## Why is the square root of ANY integer that is not a perfect square always an irrational number?

Posted by Greg in Special ProjectsIf, during those boring moments where you idly pressed numbers into an electronic calculator and randomly hit function buttons, you played extensively with the square root function – you might have seen something interesting. Provided that the integer you keyed in was not itself a perfect square, then the result of pressing the square root button always seemed to produce an irrational number – how odd is that then? I came across a proof that the square root of 2 is irrational – arrived at by a totally different route from the norm. The normal route is the centuries old reductio ad absurdum. This “new” route I found not only beautiful, but extremely powerful in that it proved that the square root of any integer that is not itself a perfect square will always yield an irrational. Here’s how it goes.

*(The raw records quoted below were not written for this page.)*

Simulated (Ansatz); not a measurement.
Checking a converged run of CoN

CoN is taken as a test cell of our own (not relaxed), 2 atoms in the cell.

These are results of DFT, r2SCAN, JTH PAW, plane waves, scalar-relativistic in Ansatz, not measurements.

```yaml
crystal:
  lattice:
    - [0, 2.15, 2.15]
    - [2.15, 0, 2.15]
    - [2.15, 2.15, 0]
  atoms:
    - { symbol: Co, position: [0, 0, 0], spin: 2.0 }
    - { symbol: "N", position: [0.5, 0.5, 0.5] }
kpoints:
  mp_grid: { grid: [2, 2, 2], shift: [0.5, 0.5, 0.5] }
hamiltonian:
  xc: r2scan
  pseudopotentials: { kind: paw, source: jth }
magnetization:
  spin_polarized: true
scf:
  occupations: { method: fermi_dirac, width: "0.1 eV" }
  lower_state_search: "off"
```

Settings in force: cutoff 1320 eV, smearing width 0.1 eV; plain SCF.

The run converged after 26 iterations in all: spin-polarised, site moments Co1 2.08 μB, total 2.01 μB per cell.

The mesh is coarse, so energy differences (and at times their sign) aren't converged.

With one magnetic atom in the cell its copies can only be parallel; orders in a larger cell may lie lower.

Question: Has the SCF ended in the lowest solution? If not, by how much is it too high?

We start off in the conventional way by assuming that the square root of 2 IS rational and may be given as m/n where m & n are both integer.

1) √2 = m/n

2) m^{2} = 2 n^{2}

That much we have seen before, but now comes the really clever bit. Factor m & n into their unique prime factors:

3) m_{1} m_{1} m_{2} m_{2 }m_{3} m_{3} … m_{r} m_{r} = 2 n_{1} n_{1} n_{2} n_{2} n_{3} n_{3} … n_{r} n_{r}

Now here’s the problem. The prime number 2 will appear an even number of times on the left hand side of the equation (if it appears at all) and an odd number of times on the right. Since the decomposition into primes is unique the prime number 2 cannot appear an even number of times on one side of the equality and an odd number of times on the other. So the square root of 2 cannot be written in the form m/n with m & n integer.

A) Although the above was shown to be true for root 2, the same argument of course would hold true for *any prime number. The square root of any prime number is an irrational.*

B) Replace 2 with ** any** integer that is not a perfect square. Now that integer may be decomposed into its prime factors, and, if the number is not a perfect square, then once again we will have an odd number of primes on one side of the equality and an even number of primes on the other.

*The square root of any integer that is not a perfect square is also an irrational.*C) Finally, replace 2 with any perfect square. Now the perfect square will decompose into ** pairs of primes** and this will give the possibility of even numbers of primes on both sides of the inequality and therefore the possibility of a rational solution.